As readers of this blog know, I write often about discrimination of various sorts. My tendency is to spotlight discrimination in crim justice institutions. But I’ve written about other institutions such as the US Navy, the Catholic Church, and the like.
Some American researchers just released a report on elite school bias. And it seems to put to rest, at least temporarily, an ongoing debate that intensified a number of years ago. Then, a lawsuit was filed against Harvard College, alleging it discriminated against Asian applicants. The ensuring inquiry eventually found that Harvard did not engage in elite school bias.
An interesting take on elite school bias.
The following article by Sarah Wood at DiverseEducation.com details the essence of the report made public July 14th.
“Higher education leaders, organizations and policymakers have long debated the use of affirmative action in college admissions.
The issue has resulted in lawsuits against selective institutions, like Harvard University, which spent six years fighting legal challenges on behalf of Asian American applicants who claimed that the Ivy League institution discriminated against them.
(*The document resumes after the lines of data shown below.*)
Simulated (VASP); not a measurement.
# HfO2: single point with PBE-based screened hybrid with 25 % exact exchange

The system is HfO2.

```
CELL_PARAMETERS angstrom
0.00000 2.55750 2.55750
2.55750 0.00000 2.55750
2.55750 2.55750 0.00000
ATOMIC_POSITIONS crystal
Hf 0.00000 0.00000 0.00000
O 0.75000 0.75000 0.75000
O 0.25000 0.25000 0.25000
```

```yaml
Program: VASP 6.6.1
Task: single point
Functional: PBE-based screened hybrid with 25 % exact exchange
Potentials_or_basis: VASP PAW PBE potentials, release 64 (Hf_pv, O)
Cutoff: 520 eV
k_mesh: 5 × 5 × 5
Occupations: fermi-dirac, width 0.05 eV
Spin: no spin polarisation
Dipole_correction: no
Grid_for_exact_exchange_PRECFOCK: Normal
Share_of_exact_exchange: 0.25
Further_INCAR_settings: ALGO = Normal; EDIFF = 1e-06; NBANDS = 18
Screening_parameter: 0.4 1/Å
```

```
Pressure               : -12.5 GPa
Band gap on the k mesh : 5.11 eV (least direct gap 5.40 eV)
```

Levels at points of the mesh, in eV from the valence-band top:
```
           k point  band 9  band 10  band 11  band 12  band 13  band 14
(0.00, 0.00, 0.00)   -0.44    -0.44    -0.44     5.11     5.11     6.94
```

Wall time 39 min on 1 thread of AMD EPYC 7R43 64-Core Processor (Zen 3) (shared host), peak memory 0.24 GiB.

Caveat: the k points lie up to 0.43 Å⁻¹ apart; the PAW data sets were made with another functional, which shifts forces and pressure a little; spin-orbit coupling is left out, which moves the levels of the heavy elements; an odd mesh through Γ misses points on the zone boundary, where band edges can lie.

New research now reveals that there is “no strong evidence” to support claims that Asian American applicants who apply to selective institutions are routinely discriminated against during the admissions process.
“When it comes to selective colleges, they really only serve a segment of the population,” said Michael Quinn, co-author of the report …and a senior analyst at Georgetown University’s Center on Education and the Workforce (CEW). “It might be advantageous to focus more on the broader funding and resource disparities between institutions.”
The CEW report analyzed enrollment trends, acceptance rates and standardized testing scores at 91 selective colleges and universities across the country.**
… Critics argue that relatively stable rates of enrollment for Asian American students over the last few decades indicates a “predetermined racial imbalance” at selective institutions.
Asian American and Pacific Islander [AAPI] enrollment at selective institutions, however, has sustained similar population share growth rates compared to other 4-year colleges.
From 1999 to 2018, the number of AAPI students at [all] four-year institutions rose from 6% to 8%, while selective colleges experienced a growth rate of 4% for AAPI students—with enrollment rates reaching 18%, the research found.
At Harvard specifically, the population of AAPI students increased from 22% to 24%. Additionally, the likelihood that any 4-year student would attend Harvard decreased by similar rates compared to AAPI students, according to the report.
Still, there is a widespread narrative about the “Asian penalty” in admissions. A 2009 study claimed Asian American students needed to score at least 140 points higher than other students to be given consideration at selective institutions.
To test this theory, CEW simulated a test-only admissions system.
Without looking at the other factors used in a holistic admissions process—such as extracurricular activities, grade-point average, personal statements and legacy status—Asian American enrollment would be minimally impacted.
The population of Asian American students would increase by 2%, which equates to less than 3,000 additional available spots at selective colleges, according to the report.
Additionally, under the simulation, the average SAT scores for accepted students grew by 90 points among non-Asian American students and by 70 for Asian American students, the research found.
The researchers indicated that a holistic admissions process “uplifts” students rather than creating “unfair higher standards” for Asian American students. …
Those who score between 1000 to 1099 on the SAT have a 79% chance of graduating from a selective college. The number increases by 6% for those students who scored above 1200, the report revealed.
“Sometimes we put too much emphasis on a couple of point differences,” said Quinn. “Larger differences might be predictive. But when we are talking about just a couple of points keeping some students out, that is not the right thing to focus on.”
Eliminating the SAT could result in selective schools choosing to admit more legacies and students who can afford to pay full tuition price, according to report co-author Dr. Anthony P. Carnevale.
“The real issue here is much bigger than all this,” said Carnevale, who is also a research professor and director of CEW. “The American education system, pre-K through college, is highly segregated. And until you change that with policies that try to provide equal opportunity from preschool to the end of your college career, you can’t have much impact.”
Your take regarding this type of discrimination?
Do you believe there’s “No strong evidence” of admission discrimination vis-a-vis Asian American applicants at selective institutions?
** Duke University’s athletic teams are known as the Blue Devils. Hence the devilish blue logo pictured among those for Stanford, Harvard, Yale, and Columbia. These indicate but a few of the 91 institutions studied across America.